Pong enjoys fruits of facing challenges

Managing Editor

FULTON, Md. (Oct. 20, 2015) — When Al Pong’s wife Mae said they should try to grow citrus trees on their Howard County farm, he said was against it at first.
The couple had fruit growing experience with a five-acre peach and apple orchard in Silver Spring but tried unsuccessfully to grow kumquats there before moving.
“That was a disaster,” Mae said of the Asian citrus trees. “We didn’t know how to take care of them.”
But after seeing citrus trees growing at a home nearby, Mae told her husband it was worth another try and Al agreed.
“It’s a challenge and I like a challenge,” said Al, a retired electrical engineer. “I guess I grew into it.”
Soon after they moved to Fulton in 2001 they started again with about a dozen trees they got from Home Depot and planted persimmons and other tree fruit on the 26-acre orchard.  Through the Southeast Citrus Expo, they connected with other growers who were outside the Florida and California growing areas and relied on University of Maryland experts to learn how to propagate their own trees which they started doing five years ago.
Now they have hundreds of citrus trees in various growth stages all in pots so they can be moved indoors for winter.
The Pongs have about 30 varieties of citrus, including Persian lime, Ponderosa lemon, pink lemon, red navel orange, Kishu tangerine, Dekopon and Bhudda’s hand.
“I’ve just kind of gradually built up,” he said. “Once I’m convinced, I try it.”
Al said his focus is growing trees that larger nurseries selling mostly ornamentals don’t carry. Many of the varieties have significance in Asian cultures or some unique feature. The fruit from a Bhudda’s hand tree has several fingerlike tentacles.
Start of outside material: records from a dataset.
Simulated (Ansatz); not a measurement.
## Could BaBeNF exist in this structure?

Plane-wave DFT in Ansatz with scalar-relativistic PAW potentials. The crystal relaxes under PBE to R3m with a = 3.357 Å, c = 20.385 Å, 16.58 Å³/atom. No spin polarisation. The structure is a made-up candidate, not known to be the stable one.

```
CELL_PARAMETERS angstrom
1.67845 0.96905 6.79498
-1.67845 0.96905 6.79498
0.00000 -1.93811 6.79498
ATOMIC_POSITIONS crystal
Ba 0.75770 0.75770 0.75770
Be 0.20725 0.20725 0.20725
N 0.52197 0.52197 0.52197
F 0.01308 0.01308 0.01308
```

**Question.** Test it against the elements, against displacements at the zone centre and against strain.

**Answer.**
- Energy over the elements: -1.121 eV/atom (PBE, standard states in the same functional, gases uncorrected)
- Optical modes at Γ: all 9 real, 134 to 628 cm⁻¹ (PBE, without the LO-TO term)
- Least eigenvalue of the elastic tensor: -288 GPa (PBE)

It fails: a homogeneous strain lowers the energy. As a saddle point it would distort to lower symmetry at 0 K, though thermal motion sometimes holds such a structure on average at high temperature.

“I try to sell the things that they don’t have,” he said of more typical nurseries. “I don’t want to compete with them,” he said.
Though he’s increased the number of trees over the years, he said it’s still not enough to have a consistent supply of fruit to sell. So marketing the trees for people to grow their own citrus fruit has been the focus.
“It’s easier for me to sell the tree. I try to create a demand for it,” Al said.
The Pongs sell some trees at the farm but the bulk of the trees sell at the seven central Maryland farmers’ markets they go to each week. Some trees are also sold to out of state buyers through the Pong’s Orchard website.
Al said his biggest challenge recently has been keeping them alive through the winter. Before threat of a freeze, they move trees into an insulated garage but the last two winters have been harsh enough to kill 30 to 50 percent of the trees.
Along with citrus the Pongs grow lots of other niche fruit and vegetables like aronia, asian pears, goji berries, figs, jujubes and asian long beans along with more standard items like peaches, apples, cherries, plums, hot peppers and grape tomatoes.
“We’re always trying new things,” Al said. “You mention it, I’ll try it.”